Maps of Objects in Terraform

Maps of Objects in Terraform

May 29, 2022

Maps of objects are my go-to types for any repeatable resource in Terraform.

When creating more than one resource, maps of objects allow for a minimal footprint and remove the need to create multiple resources of the same type and/or multiple list(<type>)/map(<type>) variables.

Terraform variables are usually defined like this:

variable "a" {
    type    = string
    default = "testing"
}

variable "b" {
    type    = number
    default = 123
}

which work for small, simple resources that consume them:

resource "example_resource" "example" {
    argument_1 = var.a
    argument_2 = var.b
}

However, this starts to get unwieldy when doing something like this:

data "aws_ami" "ubuntu" {
    most_recent = true
    filter {
        name = "name"
        values = [
            "ubuntu/images/hvm-ssd/ubuntu-focal-20.04-amd64-server-*"
        ]
    }
}

resource "aws_instance" "instance1" {
    ami                 = data.aws_ami.ubuntu
    instance_type       = var.instance_1_type
    availability_zone   = var.instance_1_az
    ...
}

resource "aws_instance" "instance2" {
    ami                 = data.aws_ami.ubuntu
    instance_type       = var.instance_2_type
    availability_zone   = var.instance_2_az
    ...
}

resource "aws_instance" "instance3" {
    ami                 = data.aws_ami.ubuntu
    instance_type       = var.instance_3_type
    availability_zone   = var.instance_3_az
    ...
}

where multiple resources have different values for the same argument. At the end of the day, this approach is not DRY at all.

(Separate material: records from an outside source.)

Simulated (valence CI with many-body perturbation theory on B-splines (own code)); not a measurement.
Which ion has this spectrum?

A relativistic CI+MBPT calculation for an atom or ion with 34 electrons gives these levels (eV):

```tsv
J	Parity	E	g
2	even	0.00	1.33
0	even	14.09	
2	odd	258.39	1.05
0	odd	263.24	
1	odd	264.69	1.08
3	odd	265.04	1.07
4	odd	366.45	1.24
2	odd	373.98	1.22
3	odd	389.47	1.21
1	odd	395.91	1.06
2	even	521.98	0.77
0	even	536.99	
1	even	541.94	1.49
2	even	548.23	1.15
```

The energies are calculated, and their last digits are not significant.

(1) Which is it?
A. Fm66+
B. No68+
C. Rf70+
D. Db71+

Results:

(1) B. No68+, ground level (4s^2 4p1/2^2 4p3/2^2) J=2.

DRY -> Don’t Repeat Yourself

A small improvement could be made by utilizing a list(string) variable:

variable "instance_types" {
    type = list(string)
    default = [
        "t3a.large",
        "t3a.xlarge",
        "t3a.2xlarge"
    ]
}

and then referencing each value in the corresponding resources like so:

resource "aws_instance" "instance1" {
    ...
    instance_type = var.instance_types[0]
    ...
}

resource "aws_instance" "instance2" {
    ...
    instance_type = var.instance_types[1]
    ...
}

resource "aws_instance" "instance3" {
    ...
    instance_type = var.instance_types[2]
    ...
}

This approach is better, but which instance type actually corresponds to which instance? Relying on the order in variables.tf is not necessarily the best indicator and there really isn’t a way to know for sure. Lists can be ordered incorrectly and may not be defined as they are intended to be consumed.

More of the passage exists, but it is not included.